Friday, November 28, 2008

Movies: Rachel Getting Married

This baggy, scraggly, mopey film reminds me of the baggy, scraggly, mopey teenagers you can usually find at mall food courts. From a distance, or to the uninitiated, there is a flash of something desirable, an artsy pain and edgy fragility particular to girls aged 13-19. Any actual time spent with them, though, reveals the same tedious troubles haunting the girls on the other side of the mall, shopping at Abercrombie and Fitch.
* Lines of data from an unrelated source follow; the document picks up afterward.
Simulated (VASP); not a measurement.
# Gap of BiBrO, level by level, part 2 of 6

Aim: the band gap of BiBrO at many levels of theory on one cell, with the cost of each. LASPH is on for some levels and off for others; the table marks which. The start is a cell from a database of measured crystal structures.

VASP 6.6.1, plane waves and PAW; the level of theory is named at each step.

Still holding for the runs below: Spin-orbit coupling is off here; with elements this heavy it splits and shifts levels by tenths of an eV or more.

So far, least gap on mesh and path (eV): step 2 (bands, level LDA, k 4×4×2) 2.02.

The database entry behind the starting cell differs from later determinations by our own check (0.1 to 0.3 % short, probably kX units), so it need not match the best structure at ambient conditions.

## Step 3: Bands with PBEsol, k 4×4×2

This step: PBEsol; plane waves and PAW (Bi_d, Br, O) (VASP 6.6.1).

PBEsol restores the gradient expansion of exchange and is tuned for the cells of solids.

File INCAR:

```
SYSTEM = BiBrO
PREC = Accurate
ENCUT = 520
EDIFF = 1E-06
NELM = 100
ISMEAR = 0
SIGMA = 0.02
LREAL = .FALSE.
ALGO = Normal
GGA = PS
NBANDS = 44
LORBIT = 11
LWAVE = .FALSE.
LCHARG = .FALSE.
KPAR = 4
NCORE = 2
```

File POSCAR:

Anne Hathaway, whose charms are consistently lost on me, is surprisingly well-cast as an awkward twenty-something who takes a break from rehab to spend a long weekend at her family compound in hoity-snoity Connecticut. It slowly comes out that Kym (with a “y,” of course, sigh) has been addicted to a variety of drugs since she was a teenager, and that, when left to baby sit her toddling brother Ethan, she drove their car into a river because she was high. He died.

Now her divorced and remarried parents are coming back to the house to see their third child, Rachel, get married. Rachel, the most tedious white girl you have ever seen, is marrying Sidney, the coolest black dude you have ever seen. Supposedly, Rachel and Kym’s father has something to do with the music industry and therefore this liaison makes sense (Sidney, too, has something to do with the music industry).

In fact, the entire movie/weekend is actually just a set piece of hipster porn where upper-class blacks and whites intermingle happily over their shared love of every kind of music, from jazz to indie rock to contemporary chamber to Caribbean electronic. Kym’s brittle moments of nerve-wracking social self-flagellation are washed over by lengthy cuts of people dancing to really good music.

But who wants to watch a movie of people dancing to really good music? If this movie doesn’t totally annoy you, it will only make you jealous—I want to hang out at that party and dance to really good music. (Everyone there, with the exceptions of Rachel and Kym, seems pretty cool, probably too much so to pass the reality test.) The cinematography—random, shaky, handheld—clearly intends to quote the home-movie/“Our Wedding” sensation, so that we in the audience get an ultra-intimate, through-the-keyhole look at the unfolding drama. But: is this a keyhole we even want to look through?